In neutrino experiments, there is no direct access to time measurements, but the distance between the source and the detector is known. Therefore, concerning neutrino phenomenological studies, time is typically superseded by space. As our aim is to test macrorealism involving measurements taken at different times, a reverse conversion of space into time is mandatory. This procedure does not affect the oscillation formula, which essentially remains the same because of the interchangeability between time and space in the relativistic regime [48].

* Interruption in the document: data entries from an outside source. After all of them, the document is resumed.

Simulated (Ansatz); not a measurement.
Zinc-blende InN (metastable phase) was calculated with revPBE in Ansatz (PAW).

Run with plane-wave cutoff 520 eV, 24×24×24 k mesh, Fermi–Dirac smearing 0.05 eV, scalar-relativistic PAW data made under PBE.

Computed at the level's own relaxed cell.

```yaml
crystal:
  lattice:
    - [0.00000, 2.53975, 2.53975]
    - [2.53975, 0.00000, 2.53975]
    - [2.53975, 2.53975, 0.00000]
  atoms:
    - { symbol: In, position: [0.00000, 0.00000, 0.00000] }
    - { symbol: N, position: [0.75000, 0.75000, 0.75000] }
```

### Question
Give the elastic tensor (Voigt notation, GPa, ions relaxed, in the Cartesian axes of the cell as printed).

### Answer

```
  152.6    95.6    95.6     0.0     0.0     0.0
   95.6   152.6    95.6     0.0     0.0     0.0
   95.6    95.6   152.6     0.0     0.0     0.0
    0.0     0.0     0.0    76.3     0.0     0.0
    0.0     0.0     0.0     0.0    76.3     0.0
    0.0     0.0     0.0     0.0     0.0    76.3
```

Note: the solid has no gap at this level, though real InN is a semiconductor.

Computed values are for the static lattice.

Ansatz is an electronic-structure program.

Now, we can integrate (23) over x and normalize it in order to obtain a consistent probabilistic description (i.e., \(\sum _\sigma P_{\sigma \rightarrow \rho }(t)=1\)). Eventually, one obtains the following oscillation formula:

$$\begin{aligned} P_{\sigma \rightarrow \rho }(t)= & {} \sum _{j,k} \, U_{\rho j} U_{\sigma k} U^*_{\rho k} U^*_{\sigma j} \exp \left(-i \frac{\Delta m^2_{j k}}{2 E} t\right)\nonumber \\{} & {} \times \exp \left(-\frac{ (\Delta m^2_{j k})^2 \, t^2}{32 E^4 \sigma ^2_x}\right) . \end{aligned}$$
(24)

The exponential damping factor is responsible for the relative spread of mass-neutrino wave packets and, in turn, for the decoherence mechanism which averages the oscillations on long-time intervals (distances). Therefore, it is possible to identify a characteristic space/time scale at which the decoherence occurs, namely the so-called coherence length

$$\begin{aligned} L^{coh}_{jk} \ = \ \frac{4\sqrt{2}\,E^2}{\left|\Delta m_{jk}^2\right|}\sigma _x . \end{aligned}$$
(25)

Finally, by specializing Eq. (24) for the two-flavor case, the oscillation formula reads

$$\begin{aligned} P_{\sigma \rightarrow \rho }(t) \ = \ \frac{\sin ^{2}(2 \theta )}{2} \, \left(1- e^{-\left(\frac{t}{L^{coh}}\right)^2}\cos \left(\frac{\Delta m^2}{E} t\right)\right) , \nonumber \\ \end{aligned}$$
(26)

with \(L^{coh} = \frac{4\sqrt{2}\,E^2}{\left|\Delta m^2\right|}\sigma _x\).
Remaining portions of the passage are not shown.